Top 10 Countries with the Worst Water Crisis

WILLS POINT, TX – March 22nd is set aside every year as World Water Day. Throughout the month and beyond, Missions Box will feature news, statistics, and human-interest stories that draw attention to multiple facets of the global crisis. This article shares insights into the Top 10 countries where the water crisis is worst.

March 22nd is set aside every year as World Water Day. Throughout the month and in the days following World Water Day, Missions Box will feature news, statistics, and human-interest stories that draw attention to multiple facets of the global crisis.
Waiting for water in Bangladesh

#10 – Afghanistan

It should surprise no one that a country in the 40/10 window would be included in the list. Afghanistan is not the only one, as you will see.

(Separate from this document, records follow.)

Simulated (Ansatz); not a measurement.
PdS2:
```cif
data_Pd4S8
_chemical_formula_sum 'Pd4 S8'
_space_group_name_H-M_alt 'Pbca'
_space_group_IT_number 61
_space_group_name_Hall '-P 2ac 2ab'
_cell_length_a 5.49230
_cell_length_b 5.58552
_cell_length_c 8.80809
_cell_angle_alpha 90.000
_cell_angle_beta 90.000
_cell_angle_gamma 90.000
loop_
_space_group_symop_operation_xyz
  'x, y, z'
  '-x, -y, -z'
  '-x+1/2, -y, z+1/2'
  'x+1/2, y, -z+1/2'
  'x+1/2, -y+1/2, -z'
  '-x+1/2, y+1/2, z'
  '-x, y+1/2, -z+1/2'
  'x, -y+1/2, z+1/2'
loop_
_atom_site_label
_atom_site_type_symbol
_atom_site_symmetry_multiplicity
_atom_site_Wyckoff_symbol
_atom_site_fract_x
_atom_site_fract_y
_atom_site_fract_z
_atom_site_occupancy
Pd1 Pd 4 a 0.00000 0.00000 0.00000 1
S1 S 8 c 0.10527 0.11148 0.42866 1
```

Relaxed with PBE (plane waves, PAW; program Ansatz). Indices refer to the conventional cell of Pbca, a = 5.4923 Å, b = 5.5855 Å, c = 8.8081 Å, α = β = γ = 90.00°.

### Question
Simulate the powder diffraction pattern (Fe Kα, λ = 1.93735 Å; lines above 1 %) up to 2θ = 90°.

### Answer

It is estimated that 87 percent of the water available for human use (including consumption) is contaminated. Contaminated water is considered the root cause of health problems in the country.

#9 – Ethiopia

Sources blame Ethiopia’s high mortality rate on the lack of available clean water. The natural shortage in this landlocked arid country is compounded by water-intensive farming and poor water management.

#8 – Chad

Chad is another landlocked, arid country located in the horn of Africa. The country is plagued by severe drought and food shortages which often occur several times each year. The total area of Chad is about 800,000 square miles, about three times the size of California. Of that, only 15,000 square miles is water.

#7 – Cambodia

Even with the Mekong River, the longest river in Southeast Asia, flowing through it, Cambodia is a water-poor country. An estimated 84 percent of the population has no access to clean water. The people are heavily dependent on catching and storing rainwater for their personal use.

#6 – Laos

The second Southeast Asian country on the list may also come as a surprise. Like Cambodia, Laos is dependent on the Mekong River for most of its water supply. Unfortunately, the Mekong is polluted with municipal wastewater, fertilizer, mining waste, and the ongoing construction of several dams.

#5 – Haiti

With clean water available to only half the population, the 2010 earthquake created disruption of water delivery infrastructure where it existed. The loss of access to clean water is expected to have the longest adverse impact from the quake.

#4 – Pakistan

Number four returns us to South Asia where only 50% of the people have access to clean water. Authorities believe that a lack of resources and water conversation plans have contributed to Pakistan’s water crisis. In addition, many people have never been taught about water conversation. Getting water is their primary goal, not the purity of it.

#3 – Syria

Thousands of lives have been lost in the Syrian conflict. Thousands more are dying due to the lack of water resulting directly from the war. The intensity and duration of the conflict have hindered humanitarian aid agencies from delivering much-needed water and supplies. Like Haiti, the lack of access to clean water will become one of the longest-lasting post-war problems.

#2 – Egypt

The depth and the purity of the once mighty Nile River, the chief source of water for Egypt, have diminished over many years. Of the estimated 3.8 billion cubic meters of wastewater and industrial effluent discharged in the Nile annually, only 35 percent has been treated. “The quality of Nile water is a matter of serious concern, since the Nile is the main source of water for the expansion of industrial, agricultural and recreational activities,” according to Fanack Water.

#1 – Somalia

Like Syria, the ravages of war have contributed to the water crisis in Somalia. The country has what is considered to be adequate water resources, but delivery systems have been destroyed to the extent that the vast majority of Somali people have to walk long distances to fetch the water their families need to survive.

Whether it is arid weather, growing populations, armed conflict, limited freshwater resources, natural disasters, lack of education, or pollution, the people in these countries – and many others – are suffering.

Remember World Water Day on March 22nd.